Jane Seymour Talks On-Set Bonding, James Bond
The star of Hallmark Movie Channel's "Lake Effects" tells THR about working with "Twilight" author Stephenie Meyer and what she thinks of her "007" role nearly 40 years later: "I didn't really want to run three paces behind a man with a gun."
Known for a slew of famous roles in her four-decade career, it's still almost impossible to bring up Jane Seymour without also thinking of her breakout role as Solitaire in 1972's Live and Let Die.
The James Bond franchise, recently celebrating its 50th anniversary, is now barely visible in the actress' rear view mirror, but the ways it informed her career are something she still feels today.
"It was a great experience, but after that I just realized I wanted to go back into the theater," Seymour, who stars in the new Hallmark Movie Channel film Lake Effects, tells The Hollywood Reporter. "I didn't really want to run three paces behind a man with a gun."

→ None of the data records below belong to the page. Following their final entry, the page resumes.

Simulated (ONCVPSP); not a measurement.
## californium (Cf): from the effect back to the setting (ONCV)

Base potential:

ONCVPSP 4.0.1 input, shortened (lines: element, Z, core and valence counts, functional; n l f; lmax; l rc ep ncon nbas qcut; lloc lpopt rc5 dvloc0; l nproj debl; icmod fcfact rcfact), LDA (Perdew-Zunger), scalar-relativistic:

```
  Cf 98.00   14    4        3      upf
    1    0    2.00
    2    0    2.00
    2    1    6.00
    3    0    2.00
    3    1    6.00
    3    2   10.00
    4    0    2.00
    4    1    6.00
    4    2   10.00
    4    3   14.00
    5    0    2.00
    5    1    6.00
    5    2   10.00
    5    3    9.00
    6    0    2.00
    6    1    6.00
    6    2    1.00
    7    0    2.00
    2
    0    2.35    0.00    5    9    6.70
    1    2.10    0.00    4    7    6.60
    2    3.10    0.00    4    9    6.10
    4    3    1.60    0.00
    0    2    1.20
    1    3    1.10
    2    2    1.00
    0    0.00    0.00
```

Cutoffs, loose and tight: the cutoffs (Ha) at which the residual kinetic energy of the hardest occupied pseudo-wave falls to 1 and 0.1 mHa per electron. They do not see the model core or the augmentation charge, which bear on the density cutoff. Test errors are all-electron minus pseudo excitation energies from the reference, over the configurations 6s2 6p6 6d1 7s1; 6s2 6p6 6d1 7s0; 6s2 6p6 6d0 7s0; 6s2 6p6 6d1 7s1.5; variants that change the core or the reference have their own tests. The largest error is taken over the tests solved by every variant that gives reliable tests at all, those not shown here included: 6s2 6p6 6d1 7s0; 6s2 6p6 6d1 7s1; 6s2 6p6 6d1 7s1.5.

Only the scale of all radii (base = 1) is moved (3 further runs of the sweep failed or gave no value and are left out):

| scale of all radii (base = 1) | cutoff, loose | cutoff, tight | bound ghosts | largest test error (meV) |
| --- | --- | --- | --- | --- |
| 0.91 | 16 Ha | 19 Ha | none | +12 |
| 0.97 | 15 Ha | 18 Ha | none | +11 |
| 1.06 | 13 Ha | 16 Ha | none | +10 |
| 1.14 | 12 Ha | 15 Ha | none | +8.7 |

That decision -- which led to roles Hamlet, Macbeth and Amadeus, among others -- is something Seymour says a lot of people still question. "I think a lot of people thought that I failed by doing that, but I was looking at the big picture," she says. "It was just ridiculously exciting at the time. I was just 20 years old."
Most recently, Seymour tackles a widow in Hallmark's Lake Effects -- a film that came together under distinctly non-Hollywood circumstances.
"When I got there I realized it was funded by local people," she says of the Virginia shoot. "We were all given people’s homes to stay in, and local retirees would drive us to and from set and local restaurants donated their food and on it went. There was a wonderful sense of camaraderie about it."
Seymour will next be seen in Austenland, a romantic comedy about a woman (Keri Russell) who travels to an English amusement park for women obsessed with Jane Austen.
"I play the awful woman who runs the place," she says, "and I'm completely wrong about everything... this absurd concept, this whole thing, It's quite funny."
Austenland, which marks Twilight author Stephenie Meyer's producing debut of non-authored material, will likely enter festival circuit later this year.
"She's unbelievable," Seymour says of Meyer. "She was very hands on. In fact, so were all of the women in that movie. Shannon Hale wrote it. Jerusha Hess directed. It was actually nothing but women."
Lake Effects airs Sunday, at 8 p.m. ET, on Hallmark Movie Channel.